Is it really true that NOEL-V is able to reach up to 4.69 CoreMark/MHz?
After series of tests, we’ve measured the best score we could with the GRLIB Release 2025.1-b4296. 10 iterations were running for almost 12 seconds with 24 MHz clock. This gives the next CoreMark result:
Benchmark was compiled using xPack GCC. Gaisler’s GCC was also tested and didn’t give any different results in execution time. Using any code optimisation or suggested flags from this page only made the result worse, making same 10 iterations run whole 145 seconds. Malloc wasn’t used. Printf wasn’t used. Messages were send into terminal using APB UART. Execution time was measured using APB Timer.
We can actually get significantly better than 4.69 CoreMark/MHz these days - should update those numbers.
Anyway, you say nothing about what NOEL-V configuration you are running on. With an IP as configurable as NOEL-V, the specific configuration makes for a lot of difference. I suppose it would be a good idea to include numbers on the web for something smaller than the HPP64 as well.

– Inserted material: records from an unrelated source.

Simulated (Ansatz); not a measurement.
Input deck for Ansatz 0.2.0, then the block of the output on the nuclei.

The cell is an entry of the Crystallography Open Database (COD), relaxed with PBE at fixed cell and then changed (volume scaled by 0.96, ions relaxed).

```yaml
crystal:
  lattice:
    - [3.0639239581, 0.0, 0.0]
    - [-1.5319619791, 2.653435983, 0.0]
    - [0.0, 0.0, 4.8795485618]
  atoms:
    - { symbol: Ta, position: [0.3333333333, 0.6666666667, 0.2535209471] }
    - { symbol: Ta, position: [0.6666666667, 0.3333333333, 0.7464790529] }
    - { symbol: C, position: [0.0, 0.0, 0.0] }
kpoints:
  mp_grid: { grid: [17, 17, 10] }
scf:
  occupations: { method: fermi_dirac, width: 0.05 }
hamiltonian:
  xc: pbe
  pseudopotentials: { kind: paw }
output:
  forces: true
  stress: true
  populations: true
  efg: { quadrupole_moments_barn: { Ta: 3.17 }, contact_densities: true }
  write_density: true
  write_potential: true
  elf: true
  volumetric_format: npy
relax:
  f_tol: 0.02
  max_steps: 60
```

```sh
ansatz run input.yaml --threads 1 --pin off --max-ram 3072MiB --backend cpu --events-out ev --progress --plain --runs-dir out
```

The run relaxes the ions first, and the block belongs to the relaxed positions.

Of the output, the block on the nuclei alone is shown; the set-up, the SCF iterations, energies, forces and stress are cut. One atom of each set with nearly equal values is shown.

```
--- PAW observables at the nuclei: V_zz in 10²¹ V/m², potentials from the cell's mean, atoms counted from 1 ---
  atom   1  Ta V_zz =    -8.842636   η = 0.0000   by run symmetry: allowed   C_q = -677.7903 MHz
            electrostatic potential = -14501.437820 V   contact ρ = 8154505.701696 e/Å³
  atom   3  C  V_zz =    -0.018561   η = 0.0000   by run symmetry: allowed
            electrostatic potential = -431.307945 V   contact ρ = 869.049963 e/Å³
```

RV64 vs RV32 should not really matter, but there are a lot of extensions that would help performance, as well as using a newer compiler. The compiler options you mention do not even include any optimization level - I hope that is just not shown there?
Aside from the above, your amazingly low numbers (and the fact that things get even worse when you try what we used) strongly suggest that you have small/no caches (or they are not working properly). CoreMark really needs to be running from L1 cache, and that requires 16+16 kByte (I+D) caches (and then making sure that the code fits, not letting the compiler unroll loops too much - O3 level optimization by itself may not be good).
I did some changes to the project. First time I forgot to mention I’m using RV32 with minimal configuration. Since then I tweaked the ‘noelvcpu.vhd‘ file in the MIN config. Those changes include:
Increasing L1 cache from 8+8 to 64+64 kBytes for each;
Field ‘bhtentries‘ set to 128;
included next extensions: Zcb, Zba, Zbb, Zbc, Zbkb, Zbkc, Zbkx;
Made sure that code executes from internal memory, generated with ‘ahbram‘.
Now, compiled with O3 level optimization and extensions mentioned above algorithm runs at 0.526 Coremark/MHz. It IS an improvement, but I still left wondering what else I can do to increase performance? Despite MMU, I don’t see anything that I can include into the project. I also doubt it’ll be a fair trade-off between perfomance and LUT’s usage.